Your public IP address, geolocation, ISP, and connection type β€” detected instantly.

Detecting your IP...

What is a public IP?

Your public IP address is a unique identifier assigned by your ISP. It reveals your approximate location and is visible to many websites you visit.

Why hide your IP?

Mobile proxies from Proxy Poland replace your IP with a real 4G/5G mobile IP from Poland or other countries, making you harder to flag to anti-bot systems.

What does VPN detection mean?

Sites and services maintain databases of known VPN/proxy IPs. If your IP is flagged, you may be blocked. Mobile proxy IPs are rarely flagged.

What is ASN?

Autonomous System Number identifies the network operator (ISP). For mobile proxies, the ASN will show a mobile carrier like LTE 4G/5G, T-Mobile, etc.

Frequently asked questions

IPv4 vs IPv6, what the public IP reveals, and how to verify proxy egress.

01What is my IP and why does it matter?+

Your public IP is the address every internet service uses to identify your connection. It determines what country / region / language a site shows you, whether you're rate-limited, and whether anti-bot systems trust your traffic. Knowing your IP is the first step to controlling your online identity.

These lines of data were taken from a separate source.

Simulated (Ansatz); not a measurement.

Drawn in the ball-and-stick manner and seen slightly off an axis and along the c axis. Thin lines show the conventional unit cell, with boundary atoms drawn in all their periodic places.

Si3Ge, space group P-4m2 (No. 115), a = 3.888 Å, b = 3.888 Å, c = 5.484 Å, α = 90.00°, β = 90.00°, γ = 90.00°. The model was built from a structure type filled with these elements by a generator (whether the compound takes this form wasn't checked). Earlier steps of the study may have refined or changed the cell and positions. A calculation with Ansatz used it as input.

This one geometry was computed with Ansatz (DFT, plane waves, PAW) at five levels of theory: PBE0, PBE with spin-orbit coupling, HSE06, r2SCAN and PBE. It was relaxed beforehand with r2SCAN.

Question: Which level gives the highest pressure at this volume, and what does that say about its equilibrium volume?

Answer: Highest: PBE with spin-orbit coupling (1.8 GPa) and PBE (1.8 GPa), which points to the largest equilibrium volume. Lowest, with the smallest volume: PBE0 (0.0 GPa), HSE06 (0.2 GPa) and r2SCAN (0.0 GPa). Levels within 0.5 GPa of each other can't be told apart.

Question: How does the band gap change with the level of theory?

02What's the difference between IPv4 and IPv6?+

IPv4 (e.g. `203.0.113.42`) is the legacy 32-bit format with ~4 billion addresses, mostly exhausted. IPv6 (e.g. `2a01:4f9::1234`) is 128-bit, effectively limitless. Most networks now run dual-stack β€” your device gets both, and which is shown depends on what the site queries.

03What is public vs private IP?+

Private IPs (`10.x.x.x`, `192.168.x.x`, `172.16-31.x.x`) are local to your home/office network β€” never visible on the internet. Public IPs are what the internet sees. This page shows your public IP.

04Why does my IP change?+

Most ISPs assign dynamic IPs that rotate when your modem reboots, your DHCP lease expires, or you switch networks (WiFi β†’ mobile data). Mobile carriers rotate IPs even more aggressively. If you need a stable IP, ask your ISP for a static plan or use a service that provides one.

05What is dynamic vs static IP?+

Dynamic = ISP can change it; static = you keep the same IP across reboots. Dynamic is the consumer default; static usually costs extra and is required for self-hosting servers, port forwarding, or any service that needs a stable inbound endpoint.

06Can sites identify me with just my IP?+

An IP alone reveals approximate location and ISP, not your name. But combined with browser fingerprint, account history, and cross-site cookies, IP becomes a strong identifier. Multi-account workflows usually need IP isolation per identity.

07Mobile carrier IP vs home ISP IP β€” what's the difference?+

Home ISP IPs are typically static or slow-changing, anchored to your address. Mobile carrier IPs (Orange, T-Mobile, Plus, Play in Poland) are shared via CGNAT β€” hundreds of users on one IP β€” and rotate frequently. Anti-bot systems treat the two very differently.

08Why might my IP be shared (CGNAT)?+

Carrier-Grade NAT (CGNAT) lets ISPs put many subscribers behind one public IPv4 address because IPv4 is exhausted. Almost all mobile networks and a growing share of fixed-line ISPs use it. Side effects: no inbound port forwarding, IP-based reputation scoring is unreliable for these IPs.

09How do I hide my real IP?+

Use a proxy or VPN. The website then sees the proxy/VPN IP instead of yours. For multi-account, scraping, or geo-targeted testing, mobile proxies (like Proxy Poland's 4G/5G IPs) are the strongest option because they follow normal consumer mobile traffic patterns.

10What's the difference between IP and MAC address?+

MAC = hardware-level identifier of your network card, only visible inside your local network. IP = address used on the internet. Sites can never see your MAC. Routers and your ISP see it on the local hop only.

11Does using a proxy show a different IP here?+

Yes β€” that's the point of this page. Connect through your proxy, reload, and the IP shown should be the proxy's, not yours. Same IP = your proxy isn't being used (typical browser config bug).

12Why are there 2 different IPs visible (IPv4 + IPv6 or browser vs network)?+

Modern OSes get an IPv4 and an IPv6 simultaneously and pick one per connection. Some sites (and tools) probe both. If you're behind a proxy that only handles IPv4, your IPv6 leaks through directly to the site β€” which is why disabling IPv6 is a common proxy hardening step.